Threes App Review: A cute, casual and challenging puzzler

Threes trailer

Threes is a unique game that mixes math with matching pairs gameplay. Threes is simple, yet surprisingly addictive and the charm of the game will ensure that you keep playing. Developers Asher Vollmer, Greg Wohlwend, and Jimmy Hinson describe Threes as the “tiny puzzle that grows on you” and it’s easy to see why.

The premise of Threes is straightforward. You are presented with a grid containing numbered tiles and have to create the highest number tile you can before your board is filled and no further moves are possible. You must swipe left, right, up and down, to combine 1 and 2 tiles to make 3s, combine 3s to make 6s, combine 6s to make 12s and so on. With each swipe, a new tile is added to the board meaning that you need to combine tiles at a rate that is as fast as they appear in order to avoid your board filling up and the game ending.

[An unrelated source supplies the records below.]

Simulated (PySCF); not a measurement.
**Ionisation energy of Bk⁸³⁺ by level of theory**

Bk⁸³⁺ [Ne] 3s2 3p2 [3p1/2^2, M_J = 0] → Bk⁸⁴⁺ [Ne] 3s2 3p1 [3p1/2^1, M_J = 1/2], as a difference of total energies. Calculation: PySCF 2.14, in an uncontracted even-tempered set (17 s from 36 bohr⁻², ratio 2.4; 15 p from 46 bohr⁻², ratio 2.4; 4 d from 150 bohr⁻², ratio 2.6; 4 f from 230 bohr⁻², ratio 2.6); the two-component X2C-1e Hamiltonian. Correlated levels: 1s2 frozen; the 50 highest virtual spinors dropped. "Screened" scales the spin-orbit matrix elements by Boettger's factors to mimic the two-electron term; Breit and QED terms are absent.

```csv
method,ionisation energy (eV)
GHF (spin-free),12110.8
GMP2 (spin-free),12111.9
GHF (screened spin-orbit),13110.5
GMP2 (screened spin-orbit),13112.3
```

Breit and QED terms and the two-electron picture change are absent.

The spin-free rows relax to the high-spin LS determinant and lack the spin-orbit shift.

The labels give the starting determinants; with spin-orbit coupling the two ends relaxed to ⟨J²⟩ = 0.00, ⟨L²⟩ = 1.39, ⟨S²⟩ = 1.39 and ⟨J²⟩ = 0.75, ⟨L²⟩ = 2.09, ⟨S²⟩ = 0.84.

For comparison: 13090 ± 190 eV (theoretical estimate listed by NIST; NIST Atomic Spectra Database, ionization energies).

However, swiping tiles moves all tiles in that direction (providing there is room to move) meaning you really have to think before you make a move. A preview of the next tile to be added to the board is also visible at the top of the screen, adding a layer of strategy to the game as you plan your moves out. In Threes, it really helps to think ahead and make smart moves to avoid your board filling up prematurely. Fortunately, Threes does help you out in this respect by giving you the next tile preview and also allowing you to slow-swipe in any direction to preview the move and giving you the opportunity to change your mind and reverse the swipe.

When the game ends you are given a total which is made up of a value attributed to each number tile. The larger your number tiles are, the more they are worth and the higher your score will be.

Threes tutorial

Picking up and playing Threes is made easy by the in-game tutorial which outlines the game mechanics as well as giving you some useful tips to prolong your game. On your first few games you’ll likely speed through, swiping quickly and ending your game with a score that could have been easily improved with a bit of forethought.

Playing Threes becomes increasingly difficult the larger your numbers become as pairing becomes much harder. That’s where strategy comes into play and the game becomes truly challenging and it is this challenge, in my opinion, that makes the game so addictive.

Threes characters

Now, if the thought of a math-based game has you recoiling in horror, it is important to note that the game isn’t simply a boring, tile-based math equation. Instead, each tile is brought to life with some color and character. Each number tile has a name – 3 is called a Trin, 6 a Thumbert, 12 a Treycee, and so on – and each has a little bio ranging from “quite sassy” to “A little goofy, but he gets by”. Further, each tile has a small, animated smiley face below the number that changes and reacts to the gameplay adding to the fun, whimsical feel.

With the sound on, you’ll realise that each character also has a little greeting when they first show up on the board. While these are minor details, they clearly show the level of detail and polish applied to this product and help to keep the gameplay from straying into the repetitive.

Threes scores

The music itself can become a little tiresome and can grate on you, especially if you are hooked into playing game after game trying to beat your high score. This isn’t a major problem though, as it can be turned off in the game settings (or you can play the game with your phone on silent).

The wrap up

The good: Simple yet addictive gameplay that really grabs and challenges you. Cute characters that keep the game from being a boring math puzzle. No pesky in-app purchases.

The bad: Music can be repetitive and borders on irritating after a while.

The verdict: Threes is a really polished product. The gameplay is dead simple yet offers a level of strategy and challenge that will keep you playing. The game is casual enough to play for a few minutes yet challenging enough to keep you playing for much longer. Threes for iPhone and iPad is available now for $1.99/£1.49 on the App Store. Check it out and let me know what you think (and if you can beat my high score of 3,570)!